The final impediment is the competition for resources to fund the investments required to build and maintain a robust C4ISR infrastructure. In a resource constrained force, greater C4ISR investments will generate “reduced investments in traditional platforms.”80 As such, weapon systems currently under development that do not integrate well into the conceptual C4ISR framework will receive “less attention, less funding, and may sometimes be cancelled.”81 The successful application of NCW concepts during OIF and OEF has already led DoD to consider a shift of over $1 billion from current programs to C4ISR during fiscal years (FY) 05 to FY 09.82 It is probable that this shift of resources will increase over time.

Some contend that during the Rumsfeld era, “all new weapon systems will be evaluated primarily on the degree to which they further the…ability to conduct NCW.”83 This is based on the belief that NCW investments will generate a “greater influence…on total battlefield performance, whereas development of traditional platforms (in measures of fire-power, speed and range) is likely to create less operational impact.”84 Although this assertion has some merit, there is considerable risk in overestimating the impact of C4ISR investments over more traditional platforms. Additionally, if the advocates and system developers get it wrong, it can lead to a transformed force that is “completely unbalanced”85 in required capabilities.

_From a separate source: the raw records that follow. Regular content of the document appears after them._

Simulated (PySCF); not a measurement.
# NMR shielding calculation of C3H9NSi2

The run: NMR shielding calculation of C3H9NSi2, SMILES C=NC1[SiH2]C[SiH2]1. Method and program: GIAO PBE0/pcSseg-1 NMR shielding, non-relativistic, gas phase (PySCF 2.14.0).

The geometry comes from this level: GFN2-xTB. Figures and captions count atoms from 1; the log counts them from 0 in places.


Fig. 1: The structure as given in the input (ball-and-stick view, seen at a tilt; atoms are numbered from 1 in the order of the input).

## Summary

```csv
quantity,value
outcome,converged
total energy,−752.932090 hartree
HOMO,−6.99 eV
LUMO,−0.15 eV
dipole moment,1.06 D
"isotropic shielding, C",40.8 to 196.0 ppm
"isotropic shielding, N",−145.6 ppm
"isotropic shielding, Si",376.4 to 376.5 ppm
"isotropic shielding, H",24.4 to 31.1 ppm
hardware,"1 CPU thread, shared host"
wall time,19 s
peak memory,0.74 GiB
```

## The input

Finally, although investment strategies may support a networked force within the next 10 to 15 years, resource constraints will delay full employment throughout the Army and the joint force for a much longer period. According to Colonel Toomey, the “current situation of digital haves and have-nots is creating a force that cannot communicate with itself.”86 He contends that the “risk of fratricide to unseen units makes an already challenging force protection and survivability problem on a complex and confusing battle field even more acute.”87 As experienced during OEF and OIF,88 we will experience interoperability issues and gaps in common situational understanding both internal to the Army and throughout the joint force.